Culture of Hoops

The Best Sports Movies This Century (So Far)

Well, we’ve officially lived through 15 years of the 21st century, and every time that kind of milestone passes, retrospectives start popping up all over the place. Not to be outdone, we wanted to take the opportunity to compile a list of the best sports movies we’ve seen thus far since the beginning of 2000. And in looking back through them, it’s a little surprising how many great ones there have been.

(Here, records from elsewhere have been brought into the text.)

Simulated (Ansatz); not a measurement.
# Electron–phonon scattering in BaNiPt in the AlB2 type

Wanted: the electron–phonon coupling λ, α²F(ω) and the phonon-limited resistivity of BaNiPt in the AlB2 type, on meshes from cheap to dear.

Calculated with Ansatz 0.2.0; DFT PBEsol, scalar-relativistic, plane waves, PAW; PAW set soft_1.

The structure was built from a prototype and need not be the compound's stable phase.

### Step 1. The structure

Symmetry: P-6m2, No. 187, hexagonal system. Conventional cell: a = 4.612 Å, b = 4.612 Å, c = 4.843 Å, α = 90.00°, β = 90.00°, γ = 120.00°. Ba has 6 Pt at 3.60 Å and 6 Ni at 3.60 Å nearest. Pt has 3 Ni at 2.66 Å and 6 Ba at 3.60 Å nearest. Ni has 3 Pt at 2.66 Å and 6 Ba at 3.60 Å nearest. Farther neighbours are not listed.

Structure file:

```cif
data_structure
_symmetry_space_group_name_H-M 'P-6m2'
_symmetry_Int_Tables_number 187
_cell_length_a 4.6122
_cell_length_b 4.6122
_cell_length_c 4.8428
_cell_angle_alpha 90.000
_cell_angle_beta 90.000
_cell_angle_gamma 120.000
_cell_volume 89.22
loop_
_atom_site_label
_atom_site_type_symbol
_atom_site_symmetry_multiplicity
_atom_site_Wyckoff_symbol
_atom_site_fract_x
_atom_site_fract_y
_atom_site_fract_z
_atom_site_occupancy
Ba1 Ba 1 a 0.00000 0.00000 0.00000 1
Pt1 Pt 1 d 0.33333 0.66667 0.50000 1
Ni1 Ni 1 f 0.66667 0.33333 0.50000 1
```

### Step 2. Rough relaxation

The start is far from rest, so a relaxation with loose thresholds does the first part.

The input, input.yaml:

Difficult though it was, we’ve narrowed things down to a top-five list. But fear not, we’ll include a list of honorable mentions as well, and you can always let us know your own favorites in the comments.


5. Miracle (2004)

Some criticized the 2004 film Miracle as perhaps a little bit “too Disney,” and to be sure the movie doesn’t do much to avoid cheesy moments or over-the-top emotion. Then again, it’s also a movie about arguably the biggest upset in the history of sports. Disney couldn’t craft a script like the U.S. hockey team’s victory over the Soviet Union if they tried to, so in a sense, any cheesiness and emotion is warranted. Additionally, this film features one of the strongest performances of Kurt Russell’s career, as well as great turns from a number of relative unknowns who, much like many members of the actual hockey team that pulled off this upset, have more or less faded into obscurity in the years since this release.


4. Seabiscuit (2003)

It’s hard to think up a cast much more likable than one headlined by Jeff Bridges, Tobey Maguire, Elizabeth Banks and Chris Cooper. That group worked together to tell this inspirational tale of an underdog racehorse that captured the hearts and imaginations of Americans in the midst of the Great Depression, and the result is incredibly heart-warming. Seabiscuit is an unconventional sports movie in the eyes of some simply because the main athlete is indeed a horse, but particularly in the context of 1930s America, horse racing was very much a sport. The real treasure of this film was the seamless way in which a true piece of history was spun into a narrative tale, all thanks to the genius of historical fiction author Laura Hellenbrand. Hillenbrand’s works also include Unbreakable, the sensational World War II survival story that was recently adapted by Angelina Jolie and even considered a sports movie by some given the background of the main character as a rare track star.


3. Rush (2013)

There may not have been a more underrated sports film this century than Rush, which starred Chris Hemsworth and Daniel Bruhl in a wonderful retelling of the James Hunt/Niki Lauda rivalry that dominated Formula 1 racing in the 1970s. Despite the star power of Hemsworth (not to mention the direction of Ron Howard), Rush performed far better internationally than in the States, largely due to many Americans’ unfamiliarity with the sport of F1. As a result, it seems largely forgotten, and often isn’t even mentioned in the sports movie category. It did receive numerous awards and nominations (including a nomination for Best Motion Picture at the Golden Globes), and it even served as inspiration for one of the themed bingo games at Gala online. These games invoke numerous TV shows, characters and films, and while movie art from Rush isn’t explicitly used, the game uses the same title and involves racing. Aside from this game, however, there’s little mention or memory of Rush in pop culture, which is truly a shame.


2. The Fighter (2010)

It would almost feel wrong to compose a list like this without including a boxing movie, given that one comes out about every two years (if not more). There have been plenty to choose from in the past 15 years, but none of the others quite stack up to The Fighter. Due in large part to the exceptional work of Christian Bale in a supporting role (he won the Academy Award), this classic underdog tale is one of the few sports movies to genuinely transcend the genre and stand as a great drama. David O. Russell directed, which began a hot streak that has since produced Silver Linings Playbook, American Hustle, and 2015’s Joy.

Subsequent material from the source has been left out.